If you work in a software development organization, you probably deal with various software development applications. These include core applications like source control, bug tracking, and continuous integration. In a small organization (less than 500 engineers), scalability is not typically a concern. Most applications in this area perform quite well when the number of users or the amount of concurrent activity remains small. This article is for the other end of the organizational spectrum, the ones who experience the challenges of using SDLC applications which were not designed to meet the needs of a large organization.
The term “commodity hardware” is nearly synonymous with horizontal scalability. When the hardware is inexpensive and seldom fault tolerant, you need to design your software to provide fault tolerance. It needs to be capable of distributing the workload across multiple systems and expanding to include more servers as usage demands. The idea of “commodity software” is similar: if the application is not designed to scale horizontally with increased load, you must distribute the projects and users across multiple instances.
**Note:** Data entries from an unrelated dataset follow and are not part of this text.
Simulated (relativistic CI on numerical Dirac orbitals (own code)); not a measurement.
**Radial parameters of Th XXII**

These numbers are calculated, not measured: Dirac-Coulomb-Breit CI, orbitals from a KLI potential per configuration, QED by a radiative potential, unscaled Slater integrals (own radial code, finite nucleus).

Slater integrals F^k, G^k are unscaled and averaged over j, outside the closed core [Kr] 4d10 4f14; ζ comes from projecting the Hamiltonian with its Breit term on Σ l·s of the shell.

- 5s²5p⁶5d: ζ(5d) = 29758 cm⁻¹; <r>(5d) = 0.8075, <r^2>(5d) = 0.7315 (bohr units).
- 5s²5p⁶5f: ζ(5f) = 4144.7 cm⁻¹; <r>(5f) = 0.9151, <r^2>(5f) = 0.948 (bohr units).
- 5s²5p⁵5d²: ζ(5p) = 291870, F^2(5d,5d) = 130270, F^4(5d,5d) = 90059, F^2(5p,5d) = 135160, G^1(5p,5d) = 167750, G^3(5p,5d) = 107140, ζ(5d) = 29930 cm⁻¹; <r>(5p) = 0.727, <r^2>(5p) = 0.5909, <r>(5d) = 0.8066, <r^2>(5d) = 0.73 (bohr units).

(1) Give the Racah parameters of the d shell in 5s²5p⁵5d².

Organizations commonly make the mistake of trying to deploy single monolithic application instances and scale them vertically to support the entire company. Unfortunately most applications are not designed for large scale deployments, so performance begins to degrade as the amount of concurrent activity increases. This is usually a result of application design limitations, and no amount of optimization or tuning is going to change that.
Of course these problems rarely present themselves during initial deployment because the application data is relatively small and the activity on the system is low. If performance degradation is gradual, it may be possible to project the resource usage forward to anticipate future requirements, but sometimes the degradation is severe or exponential. The best way to mitigate the risk of performance problems in the future is to decompose the application into smaller instances. But how do you know when an application needs to be decomposed for horizontal scaling? The answer is easy: always. Assume that an application can’t scale and you won’t be disappointed.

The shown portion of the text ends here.